Passing through London recently, I was intrigued by the fuss over ‘saving’ the pound. Not so long ago the pound was worth five dollars, and now sterling is hovering not far above five quarters. A cynic may think it is beyond saving. After all, no-one protests in Rome to ‘save the lira’.
I can even remember when Britain went decimal. Who was shouting then to save the shilling, the farthing or the florin? And even earlier, the guinea and the groat went the way of all gold-backed currencies without too many tears shed.

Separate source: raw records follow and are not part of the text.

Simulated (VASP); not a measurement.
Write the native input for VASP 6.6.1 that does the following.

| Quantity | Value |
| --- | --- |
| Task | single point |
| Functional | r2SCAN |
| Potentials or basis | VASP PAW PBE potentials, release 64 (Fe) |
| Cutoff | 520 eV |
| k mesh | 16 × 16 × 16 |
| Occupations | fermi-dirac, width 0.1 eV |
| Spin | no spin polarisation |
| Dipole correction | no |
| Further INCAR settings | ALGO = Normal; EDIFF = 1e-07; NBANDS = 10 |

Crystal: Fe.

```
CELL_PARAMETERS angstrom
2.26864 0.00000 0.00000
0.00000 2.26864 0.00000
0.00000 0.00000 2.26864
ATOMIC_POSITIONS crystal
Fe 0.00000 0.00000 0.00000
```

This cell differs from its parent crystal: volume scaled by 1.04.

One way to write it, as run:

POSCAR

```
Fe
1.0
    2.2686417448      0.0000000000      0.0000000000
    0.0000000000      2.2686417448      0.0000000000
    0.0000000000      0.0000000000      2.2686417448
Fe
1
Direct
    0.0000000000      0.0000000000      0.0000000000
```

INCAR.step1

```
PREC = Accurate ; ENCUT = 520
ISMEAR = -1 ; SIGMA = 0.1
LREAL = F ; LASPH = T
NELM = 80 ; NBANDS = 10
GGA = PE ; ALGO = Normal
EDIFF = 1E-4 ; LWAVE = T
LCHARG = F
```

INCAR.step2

Only last year, the US abandoned the ‘mill’ with no protest from the American public, a group so conservative it keeps the world’s most easily forged bank notes rather than alter its beloved greenbacks. It helped that few, if any, knew mills existed – at ten to the cent. Even fewer ever clutched them in their sweaty little hands on the way to the candy store.
But the mill survived two centuries after Thomas Jefferson invented it, along with an assumed right to a central bank. (No Virginia, Alan Greenspan is not mentioned in the declaration of independence, nor the constitution.)
But looking at the poor performance of the euro, and the problems of matching economic cycles so the UK can join, gives rise to further speculations. If the pound reflects the idiosyncrasies of the British economy, and helps it throb along lustily as the Europeans flop flaccidly, then having a local currency within a free trade area may be no bad thing.
After all, currency values are undoubtedly a great aid to competitiveness, and we are led to believe they are every bit as irrational as the twitching-Parkinsonian-hidden-hand of the market. Europe is running a heavy balance of payments surplus in contrast with the US, which has been running a huge deficit. So the euro is low and the dollar is high, injuring American competitiveness – and still the euros flow westward across the Atlantic. This is not just counterintuitive; in the long term, it has to be economic insanity for all concerned.
The dollar clearly needs attention. I’m not talking about the strong dollar that is causing US manufacturers grief, but the regional dollar. Surely the slower growing US regions should be thinking of emulating the British by setting up their own currency? We may believe the dollar is a unified currency and that the US is a unified economy, but when you travel ‘from California to the New York Island,’ it is obvious that our land is almost as diverse as Europe. The best and most immediate barometer for the local exchange rate is a quick glance at the ATMs in each place, and what they offer for withdrawal. Out in the boondocks, the machines begin at $20 and occasionally reach $100. My neighborhood midtown Manhattan magic money machines begin at $100 and work up to $500.
So is a New York dollar the same as a Poughkeepsie dollar or an Arkansas dollar? When Arkansas governor Bill Clinton found a lucrative job on the state payroll for Gennifer Flowers (remember?), what was really surprising was not the nepotism and patronage, but the salary. At $14,000 it was half of what a would-be typist with impossibly long false nails and a bad case of dyslexia would earn in Manhattan. His Arkansas dollars were clearly worth twice as much as the New York variety, hence, no doubt, his perpetual self-satisfied smirk.
What works on an international level should work on a local level. In this era of states’ rights, it is worth remembering that each of the original colonies had their own currencies so the state governments could get the benefit of seigniorage and local control of the money supply. Why not reintroduce local currencies to the US?
If the US mint can issue 25 cent pieces for each state, then it is only a small step to issuing local dollars. In practice, it may perhaps be a trifle adventurous to go to the state level. No state where the invisible hand from the graveyards determines the results of elections could be seriously trusted to appoint reputable central bankers to wrestle the invisible hand of the marketplace.
However, the dozen or so regional Federal Reserve banks should surely be able to set local interest rates and money-issuing guidelines in their respective areas. If Cleveland is having a hard time, then let the local Fed devalue the Cleveland dollar and make it competitive with Canada across the lake and Chicago down the shore. Of course there would be a few teething problems, but nothing we haven’t seen before in places like Russia where true Chicago-school economics were forced down people’s throats. It will be a blow for liberty, which will rescue Americans from the tyranny of an overweening government that has usurped the currency with no constitutional mandate to do so.